And it's four years almost to the day when I broke a seam in my mind's eye (you know what I mean) and had a bit of a burn-out and had to stay home from school (=work) for four-weeks-and-then-some. I started those weeks as a quivering wreck, unable to stomach the horror of actually having admitted it out loud that I was too unhappy and exhausted to go on. By about week two-and-a-half, I had recovered enough to decide I'd – purely on speck, you understand – sit the uni entrance exam, so that in a year's time, when I would have to apply again, you see, I would have the experience of having sat the entrance exam once.

And the rest is history. My history. So here I am, in spite of many things, not drowning but waving to those my two selves of five and four years ago, respectively, going attagirl, you've got fighting spirit and what it takes, I'm proud of you, go get it, tiger.

It's actually reasonably easy to praise your past self overmuch from the distance of the future. At least here in my House of Future and Past it is, and this is A Very Private Place Indeed. But do you know what, gentle Reader? I actually can praise myself, these days. I have worked hard. Really hard. And I am very driven, and hard work and drivenness will carry me right the way through my life.

Do you remember my incredibly talented and lovely as well as dear and beloved friend Rebecca? Well here's a video of her two-man band doing one of their very new songs. I love it, it's beautiful and honest, real and true.

10 comments:

Sabine said...

Three massive cheers! Wait, loads more!

Anna MR said...

Sabine – thank you. It's a really special thing to receive cheers and congrats and genuine sharing of my joy at this almost-here fulfillment of not only a dream, but years of actual hard work instead of just dreaming, from a representative – and a highly special one such as you – of this online community of like minds, no matter how loosely we are in touch.

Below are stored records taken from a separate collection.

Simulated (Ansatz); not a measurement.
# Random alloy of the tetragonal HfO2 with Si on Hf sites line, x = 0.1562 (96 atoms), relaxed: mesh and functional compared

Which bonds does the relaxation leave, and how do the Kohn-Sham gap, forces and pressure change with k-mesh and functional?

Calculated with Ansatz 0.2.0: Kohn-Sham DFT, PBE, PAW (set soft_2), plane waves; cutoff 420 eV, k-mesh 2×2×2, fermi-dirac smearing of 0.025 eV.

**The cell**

Of course, because I'm a hard-working and driven dreamer, I am already in the process of working for and driving myself towards more dreams. Greedy? Greedy for the fulfillment of big dreams? That'd be me, Ma'am and Sir, that'd be me.

I have learnt a lot. And it's not a little thanks I owe to the liberty I feel I have gained and learned from playing on this internet playground. Thank you again.

x

Fire Bird said...

Good on you Anna. Love your grit and determination. And humour and playfulness, while we're in loved up mode here.

Sabine said...

Thank you Anna for your thoughtful comments, here and on my blog.

It is hard work, isn't it, all that surviving and living and accepting and being here. If someone would have told me five years ago about all the turns my life has taken since, I think I would have laughed it off as something too impossible.
Adversity was what happened to other people.

And yet, and yet...we can find incredible resilience even when our physical energy is low as hell. That has been my lesson. Quite profound and humbling.

As for life after death?
Most days, I hope there is just nothing and that maybe it is all about not taking myself, about us not taking ourselves too damn serious. After all, we are just another species on this planet.
On other days, I am fierce jealous of some of my very old, half blind and by now immobile catholic aunts and the way they hold on to their rosary beads.

Be well.

Anna MR said...

Lovely Firebird, beautiful Tulilintu, hei. Very good to see you, and yay! for loved-up modes – thank you. I love being in loved-up mode. It's good, isn't it? Yes it is.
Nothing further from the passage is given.